The Super Eagles were (expectedly?) knocked out of contention for Africa’s top football prize by Algeria in Cairo on Sunday. Opinion has been largely divided about the Franco-German coach: did he do well? Did the team play as well as they could, or we just witnessed sparks where there should have been a raging fire?
So many questions. But one thing we must be clear about: there are three ways a nation, club fans and the team (or Federation and club officials) think about their coach – he is either getting the players to deliver above their perceived capability, delivering results that are below standard, or just chugging along at ‘normal’. That is, the team end up where they are expected. Where does Gernot Rohr belong?
Followers of the English Premiership will remember the Leicester team that were Champions in 2015-16 season, they performed above expectations. The Wolverhampton Wanderers team of last season, the Greece team that won the European Championships and the Madagascar team at the 2019 AFCON, all were extra-ordinary achievers.
On the other hand, every time Jose Mourinho is sacked from a team – the team is deemed to be under-performing; every Argentina team to the World Cup since Lionel Messi emerged have been in the same bracket. Egypt sacked Javier Aguirre and Tanzania got rid of Emmanuel Amuneke, simply because the two countries expected more from those coaches.
The point is: is it possible the Eagles could have done more under Rohr, given what we had going to the Nations Cup? A good coach takes a team of excellent individuals and turns them into a battering ram: Mourinho (at his best), Pep Guardiola, Diego Simeone, Djamel Belmadi (Algeria National Team) are few examples of coaches who have done this.
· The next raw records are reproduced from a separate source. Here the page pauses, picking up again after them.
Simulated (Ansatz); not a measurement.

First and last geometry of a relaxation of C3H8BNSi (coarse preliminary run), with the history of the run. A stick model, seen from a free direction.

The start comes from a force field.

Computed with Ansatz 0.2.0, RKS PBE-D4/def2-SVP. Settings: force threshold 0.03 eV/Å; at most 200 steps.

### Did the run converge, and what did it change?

On the other hand, Nicolas Dupuis (Madagascar), Otto Rehaggel (Greece 2004), Herve Renard (Zambia, 2012), Jose Mourinho (with Porto) and the late Stephen Keshi (with the 2013 Super Eagles) are examples of managers who took a collection of average players and turned them into a fearsome unit. Here are a few thoughts I’ve shared on Rohr since he took over the Nigerian job:
“However, some other coaches have also done good work with Super Eagles, but left unceremoniously. Rohr has started well: the World Cup may be his testing ground, but the Nations Cup will be his judgement ground”
“But the attack was a study if you were looking to be amused: individual play, misplaced passes, mishit shots, players colliding with each other, confusion about roles…name it, that game has it. And that has been the issue with the Super Eagles for a while”
“Zambia is an example of what teams at the World Cup will do: research your team and come up with a counter. If the NFF wants the Eagles to go further than they have ever done at the competition, then the team must be tweaked. The Eagles, as they are now, are built for a first round exit”
“Two players based in China, and a player who has not played a game in the Bundesliga, pairing one that plays in Turkey were the keys to dismantling the African Champions. Individual talent is good, but those talents must fit into a team structure”
The NFF boasted that the Eagles will have “the best ever World Cup” before the team departed for Russia, it turned out to be a dream. The Eagles were supposed to be a better unit at the Nations Cup, following a process of ‘growth’ but we saw the same headaches in Egypt like we saw in Rohr’s first game. The Franco-German has not failed, he just has not moved the Eagles forward.